NEW YORK: Bookish, a book review and retail website backed by three major publishers, is using social and digital media to create personal connections between readers and authors.
The site, which launched this month, includes author interviews and videos, reviews, reading lists, and a recommendation engine. Bookish sells books directly or refers users to other online retailers such as Amazon.com, BarnesandNoble.com, and independent booksellers. It also unveiled a mobile e-reader app for iOS last week, adding to its version for Android devices.
Hachette Book Group, Penguin Group, and Simon & Schuster founded Bookish and remain shareholders in the company, though Bookish CEO Ardy Khazaei said the publishers have no editorial involvement. The site's goal is to connect readers with books and authors and to “help expand the book market,” he explained.
Social media is playing a large role in those outreach efforts. Bookish has platforms on Facebook, Twitter, and Pinterest. Its Pinterest page includes photo boards of libraries, book-related graffiti, literary tattoos, and reading infographics. Bookish is also holding regular Twitter chats with authors.
The firm LBG Public Relations is assisting with PR efforts. Bookish is targeting media including business and technology outlets, publishing industry trades, literary magazines, and bloggers.
Bookish has a staff of seven editors who oversee 18 different subject areas, Khazaei said. The editors are responsible for writing articles as well as procuring exclusive content for the site. For example, Bookish published a piece Tuesday by record producer Clive Davis in which he selected his favorite music books.
“We've tried to create more depth of content and information relating to books and authors than you might get in most places online, as well as bring in the independent expert point of view,” added Khazaei. “We want to become an important venue for consumers to be exposed to things relating to books and authors.”

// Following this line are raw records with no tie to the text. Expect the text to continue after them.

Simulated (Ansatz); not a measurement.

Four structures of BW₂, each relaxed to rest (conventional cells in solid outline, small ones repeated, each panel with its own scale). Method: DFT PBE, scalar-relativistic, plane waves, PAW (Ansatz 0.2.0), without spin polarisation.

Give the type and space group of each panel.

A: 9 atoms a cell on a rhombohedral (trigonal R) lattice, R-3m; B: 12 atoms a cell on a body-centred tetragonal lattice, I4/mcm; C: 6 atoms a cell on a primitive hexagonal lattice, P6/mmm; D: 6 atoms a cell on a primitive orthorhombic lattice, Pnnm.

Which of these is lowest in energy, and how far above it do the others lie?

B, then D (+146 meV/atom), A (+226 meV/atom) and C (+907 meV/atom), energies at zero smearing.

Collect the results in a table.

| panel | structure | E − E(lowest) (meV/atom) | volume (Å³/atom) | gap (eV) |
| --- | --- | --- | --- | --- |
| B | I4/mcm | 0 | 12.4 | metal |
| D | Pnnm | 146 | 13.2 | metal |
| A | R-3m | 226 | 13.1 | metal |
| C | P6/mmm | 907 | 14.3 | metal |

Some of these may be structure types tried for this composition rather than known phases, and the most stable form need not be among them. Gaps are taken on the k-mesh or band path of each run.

Bookish's efforts to grow the book market come at a time when the publishing and bookselling industries are undergoing significant change. Last week, the US Justice Department approved the merger between Penguin and Random House, which would create the largest book publisher in the world. Publishing executives have said the combined company would help them compete with the likes of Amazon, Google, and Apple.
Meanwhile, bookselling chain Barnes & Noble is struggling. The company said last week that it would not meet quarterly earnings expectations and sales in its Nook digital unit are declining.
“With fewer physical bookstores around, the discovery of new books has become more problematic for the industry,” Khazaei noted. “We fit in between the consumer and the transaction – helping them find books, but also get information about books and authors.”